Teppanyaki master. Magician. All-around great guy. All those descriptions pretty much describe Chef Kevin Matsuda of Musashi Japanese restaurant at the Hyatt Regency and Spa Hotel in Waikiki.

Kevin was one of four chefs featured on the Food Network’s Flying Knives Teppanyaki competition which aired last July.

On our visit at Musashi, he was much more relaxed than he appeared to be on the show, and spent as much time with his magic tricks and joking around as he did cooking for us, making the experience that much more interactive, fun and exciting.

Musashi is one of four featured restaurants at the Hyatt Waikiki, along with Colony (steaks), Ciao Mein (Chinese-Italian fusion) and Terrace Grill (continental).

While there are private table also available for dining at Musashi, the highlight of the experience is at the Teppanyaki station; the price for the latter about $50 to $75 per person, depending which meal set you choose.

Here, your meal begins with a sushi set served by the wait staff…

When this arrives, the Teppanyaki chef – in the case Kevin – arrives and begins his preparation, including introductions to everyone on the table surrounding the grill. By this time, you get to know all the parties you’re dining with, as there are seating for 12 at each station, and you’ll likely be sharing the experience with folks you may not formerly know. Good fun!

I might add, that sushi was absolutely perfect.

Then as the chef begins cooking, you’re brought accompaniments for the meal, which includes rice, Tsukemono (picked vegetables) and Miso soup.

Chef Kevin likes to make things personal, and since he knows my girlfriend and her friends who we dined together with, Kevin carved our names into cucumbers and set them on the grill in front of our seat…

How cool is that?! He also uses it as a barricade for the onslaught of mushrooms that start the grilling session. Yum.

Here you can see how he carefully organizes his arrangement, with the lobster and scallops sitting off on the cool spot on the side awaiting their turn…

A pinch of salt is all that’s needed!

As you’ve seen in the first photo, here it is again in proper sequence as he builds the “Volcano”…

Oh, don’t mind, just a couple pieces of lobster wanted to get acquainted..

As the scallops cook, he take time out to bust out another magic trick…

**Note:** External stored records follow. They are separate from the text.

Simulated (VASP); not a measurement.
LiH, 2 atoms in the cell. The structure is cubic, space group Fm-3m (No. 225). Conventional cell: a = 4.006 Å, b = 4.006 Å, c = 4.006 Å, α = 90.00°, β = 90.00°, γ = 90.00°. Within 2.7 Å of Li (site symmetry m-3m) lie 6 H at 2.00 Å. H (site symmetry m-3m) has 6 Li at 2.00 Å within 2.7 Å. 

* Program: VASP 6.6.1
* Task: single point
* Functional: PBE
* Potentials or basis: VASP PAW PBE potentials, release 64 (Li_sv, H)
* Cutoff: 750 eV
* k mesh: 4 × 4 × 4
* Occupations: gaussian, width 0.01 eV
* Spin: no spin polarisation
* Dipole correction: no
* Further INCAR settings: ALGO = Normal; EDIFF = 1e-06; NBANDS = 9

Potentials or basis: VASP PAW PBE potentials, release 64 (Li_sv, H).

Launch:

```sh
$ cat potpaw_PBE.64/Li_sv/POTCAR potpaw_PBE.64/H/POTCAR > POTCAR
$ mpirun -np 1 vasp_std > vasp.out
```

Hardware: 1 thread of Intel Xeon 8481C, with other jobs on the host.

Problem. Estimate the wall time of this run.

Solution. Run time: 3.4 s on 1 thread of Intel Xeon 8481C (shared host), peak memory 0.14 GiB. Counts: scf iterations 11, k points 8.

Kevin, the show’s name is “Flying Knives”, not “Flying Lemons”…


Yeah, yeah, O.K., wait, another magic trick!…

1-2-3… voila!…

Grilled cucumbers, mushrooms, scallops shrimp and lobster? Folks, it doesn’t get any better than this! While this doesn’t have any presentation factor, keep in mind that this is a dynamic cooking environment, and the chef doesn’t have time or space to “plate” each dish. Everything on the grill is distributed in bite-size portions to each diner’s plate as the show goes on.

This is as much a show as it is a dining experience.

Since these are simply seasoned with salt and pepper, you’re given a misoyaki and sesame-shoyu dipping sauce…

And just when you thought that was great, now comes the prime – not choice – New York Strip Steaks!…

The magic continues, the food excellent and everything was perfect. Mahalo Kevin!…

Teppanyaki Chef Kevin Matsuda

Food Network Challenge: Flying Knives
Kitchen Magician
Hyatt Regency & Spa Hotel Waikiki

7 thoughts on “Magic & Flying Knives at Musashi

  • February 10, 2008 at 3:46 am

    Looks terriffic!

    I’m back in Hawai’i nei!

  • February 10, 2008 at 4:27 am

    niffty name tags on those cucmbers. Great pics. Btw, did you use a flash for that “flying lemon” photo?

  • February 10, 2008 at 4:41 am

    I remember watching that show! that was a lot of mushrooms!

  • February 10, 2008 at 8:29 am

    I’ll admit – i’ve only had Teppanyaki once (at a Benihana in Los Angeles) and found the experience pretty tacky and the food mediocre – but after reading this entry along with the terrific photos gotta say that your meal at Musashi looked awesome! I’ll have to give this place a try next time i’m back on the islands.

  • February 10, 2008 at 7:07 pm

    Garrett, I can understand how your experience may have been “tacky”, as the chef at the helm truly is crucial with Teppanyaki. More so than just about any other dining situation I can think of.

    The key in the food here was the quality and freshness of the meat, seafood and vegetables, which was top-notch. Teppanyaki is basically griddled food, using just oil, salt and pepper, so it relies heavily on the quality of the ingredients in order to taste good. Our experience at Musashi was in favor of that.

    If you ever visit Musashi in Waikiki, by all means, request Kevin to be your chef, and you’ll certainly have a wonderful experience.

    Ron, I used full auto mode in all those photos, as I didn’t have time to mess with manual adjustments. With that, every shot fired the flash.

    Nate, glad to hear you’re back home! Surely you’ll be posting new entries on your local grinds visits. Will check it out.

    Hi Kat!

  • February 11, 2008 at 5:05 am

    pomai – made big mistake, forgot to bring the donload cable. gotta find a replacement to use here or the pixs gotta wait until I get back. shucks!

  • February 13, 2008 at 2:17 am

    I recently found your blog and have been enjoying all that you have shared. Wow, this Teppanyaki looks great – I must try the next time I’m home.

    Looking forward to more of your entries.